I don't know if this is generalisable. As a demo, I wrote a minimal example test.cpp

#include <iostream>

struct mystruct
{
  int i;
  double x;
} mystruct_1;

int main ()
{
  mystruct_1.i = 2;
  mystruct_1.x = 1.242;
  std::cout << "Blarz";
  std::cout << std::endl;
}

Now I run g++ -g test.cpp -o test as usual and fire up gdb test. Here is a example session transcript:

(gdb) break main
Breakpoint 1 at 0x400898: file test.cpp, line 11.
(gdb) run
Starting program: ...

Breakpoint 1, main () at test.cpp:11
11        mystruct_1.i = 2;
(gdb) step
12        mystruct_1.x = 1.242;
(gdb) step
13        std::cout << "Blarz";
(gdb) python mystruct = gdb.parse_and_eval("mystruct_1")
(gdb) python print mystruct
{i = 2, x = 1.242}
(gdb) python print eval("dict(" + str(mystruct)[1:-2] + ")")
{'i': 2, 'x': 1.24}
(gdb) python print eval("dict(" + str(mystruct)[1:-2] + ")").keys()
['i', 'x']

1 Comment

Thanks for this workaround! Sadly, it will not work for structs with strings or other structs inside. So this solution will not always work!
0

These days:

(gdb) python import sys; print(sys.version)
3.10.8 (main, Oct 15 2022, 19:00:40)  [GCC 12.2.0 64 bit (AMD64)]

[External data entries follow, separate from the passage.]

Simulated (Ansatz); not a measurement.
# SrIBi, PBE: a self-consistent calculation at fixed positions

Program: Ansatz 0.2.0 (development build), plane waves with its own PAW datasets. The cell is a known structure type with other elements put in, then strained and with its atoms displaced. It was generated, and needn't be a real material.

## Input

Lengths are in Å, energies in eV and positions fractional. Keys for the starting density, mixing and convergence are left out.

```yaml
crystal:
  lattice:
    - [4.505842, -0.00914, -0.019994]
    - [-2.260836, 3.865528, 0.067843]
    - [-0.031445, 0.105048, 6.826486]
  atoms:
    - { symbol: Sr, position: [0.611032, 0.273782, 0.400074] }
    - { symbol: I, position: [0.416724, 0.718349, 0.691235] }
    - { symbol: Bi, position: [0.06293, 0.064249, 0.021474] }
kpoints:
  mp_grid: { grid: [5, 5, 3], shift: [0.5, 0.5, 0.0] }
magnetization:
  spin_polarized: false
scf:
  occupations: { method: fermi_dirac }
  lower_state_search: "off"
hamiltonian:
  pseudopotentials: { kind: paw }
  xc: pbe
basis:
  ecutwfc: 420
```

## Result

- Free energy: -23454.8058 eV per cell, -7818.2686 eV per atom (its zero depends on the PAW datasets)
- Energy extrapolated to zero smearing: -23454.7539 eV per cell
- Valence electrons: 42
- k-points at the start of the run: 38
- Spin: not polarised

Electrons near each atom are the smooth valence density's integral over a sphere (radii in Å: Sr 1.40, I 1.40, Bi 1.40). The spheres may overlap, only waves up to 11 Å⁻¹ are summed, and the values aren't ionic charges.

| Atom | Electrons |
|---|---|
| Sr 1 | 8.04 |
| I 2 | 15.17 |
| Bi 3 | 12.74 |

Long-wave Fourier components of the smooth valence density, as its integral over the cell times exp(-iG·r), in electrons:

... it got a lot easier, properties are keys in dict - here is an example:

test_struct.c:

#include <stdint.h>
#include <stdio.h>

struct mystruct_s {
  uint8_t member;
  uint8_t list[5];
};
typedef struct mystruct_s mystruct_t;

mystruct_t mystruct = {
  .member = 0,
  .list = { 10, 20, 30, 40, 50 },
};

int main(void) {
  printf("mystruct.member %d\n", mystruct.member);
  for(uint8_t ix=0; ix<sizeof(mystruct.list); ix++) {
    printf("mystruct.list[%d]: %d\n", ix, mystruct.list[ix]);
  }
}

Then compile and enter gdb:

gcc -g -o test_struct.exe test_struct.c
gdb --args ./test_struct.exe

... then in gdb:

(gdb) b main
Breakpoint 1 at 0x140001591: file test_struct.c, line 16.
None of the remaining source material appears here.